- West End Substation
The West End project came about in response to a study by the Ohio Department of Transportation (ODOT). The Brent Spence Bridge, which takes interstates 71 and 75 across the Ohio River, is aging and needs to be replaced. However, the existing Duke Energy West End Substation was just a few hundred feet west of the existing bridge. The new bridge will cross directly through the East Yard lattice structure. As a result, a new substation yard had to be built in the adjacent area.
Furthermore, the West End site formerly included a manufactured gas plant (MGP), and before construction, the existing facility required remediation. Finally, because the site is on the north bank of the Ohio River, all electrical infrastructure had to be installed above flood levels.
The new East Yard design consisted of a 16-bay, 138-kV lattice structure for a breaker-and-a-half switchyard. Due to the flood level constraint, all equipment including power transformers and circuit breakers had to be installed at least 17 feet above grade, as opposed to sitting on foundations on the ground. Aging equipment in the existing yard was replaced as part of this project. In all, the project involved four 138/13-kV transformers and ground banks (with provisions for a future fifth), 16 138-kV breakers, 20 13-kV switchgear breakers, three overhead 138-kV transmission lines, two underground 138-kV transmission lines, two 138-kV tie busses, and 12 13-kV tie busses. All bus and equipment had to be designed for 50kA fault current.

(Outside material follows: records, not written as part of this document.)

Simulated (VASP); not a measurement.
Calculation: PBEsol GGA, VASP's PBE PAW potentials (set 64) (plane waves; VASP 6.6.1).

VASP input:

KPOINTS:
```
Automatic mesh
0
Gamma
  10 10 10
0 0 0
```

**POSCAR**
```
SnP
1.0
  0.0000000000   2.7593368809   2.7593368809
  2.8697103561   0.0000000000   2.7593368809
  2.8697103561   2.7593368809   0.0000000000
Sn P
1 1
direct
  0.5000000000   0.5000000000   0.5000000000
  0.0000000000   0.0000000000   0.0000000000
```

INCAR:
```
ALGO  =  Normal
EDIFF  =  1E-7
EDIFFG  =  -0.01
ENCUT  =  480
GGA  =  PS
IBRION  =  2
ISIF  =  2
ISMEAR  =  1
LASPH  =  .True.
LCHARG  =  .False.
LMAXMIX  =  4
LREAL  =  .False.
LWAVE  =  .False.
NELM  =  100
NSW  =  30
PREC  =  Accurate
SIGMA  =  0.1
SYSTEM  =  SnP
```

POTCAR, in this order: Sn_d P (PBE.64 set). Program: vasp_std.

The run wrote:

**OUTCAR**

Duke Energy decided that all transmission relaying should be replaced as part of this project. The protection and control design involved almost 90 panels and 1,000 engineering drawings. Burns & McDonnell completed the engineering design for all equipment in the new control building in spring 2014; the engineering necessary to tie into the existing 13-kV downtown network was finished in summer 2014. This project was constructed in advance of the Brent Spence Bridge replacement project, allowing downtown Cincinnati’s power to run uninterrupted throughout a major infrastructure renovation.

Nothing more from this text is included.